In-Memory Computation of a Machine-Learning Classifier in a Standard 6T SRAM Array

• Published in: IEEE journal of solid-state circuits Vol. 52; no. 4; pp. 915 - 924
• Main Authors: Jintao Zhang, Zhuo Wang, Verma, Naveen
• Format: Journal Article
• Language: English
• Published: New York IEEE 01.04.2017; The Institute of Electrical and Electronics Engineers, Inc. (IEEE)

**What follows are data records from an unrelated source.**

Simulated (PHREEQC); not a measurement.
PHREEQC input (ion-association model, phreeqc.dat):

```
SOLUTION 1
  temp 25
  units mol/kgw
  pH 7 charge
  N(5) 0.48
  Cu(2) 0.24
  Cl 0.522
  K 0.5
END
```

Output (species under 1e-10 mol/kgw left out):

• Subjects: Accuracy; Algorithms; Analog computation; Arrays; Boosting; Circuits; Classifiers; Computational modeling; Computer architecture; Discrete systems; Image classification; image detection; in-memory computation; Machine learning; Machine learning algorithms; Prototypes; Random access memory; Signal classification; Static random access memory; Training
• ISSN: 0018-9200; 1558-173X
• DOI: 10.1109/JSSC.2016.2642198

This paper presents a machine-learning classifier where computations are performed in a standard 6T SRAM array, which stores the machine-learning model. Peripheral circuits implement mixed-signal weak classifiers via columns of the SRAM, and a training algorithm enables a strong classifier through boosting and also overcomes circuit nonidealities, by combining multiple columns. A prototype 128 × 128 SRAM array, implemented in a 130-nm CMOS process, demonstrates ten-way classification of MNIST images (using image-pixel features downsampled from 28 × 28 = 784 to 9 × 9 = 81, which yields a baseline accuracy of 90%). In SRAM mode (bit-cell read/write), the prototype operates up to 300 MHz, and in classify mode, it operates at 50 MHz, generating a classification every cycle. With accuracy equivalent to a discrete SRAM/digital-MAC system, the system achieves ten-way classification at an energy of 630 pJ per decision, 113× lower than a discrete system with standard training algorithm and 13× lower than a discrete system with the proposed training algorithm.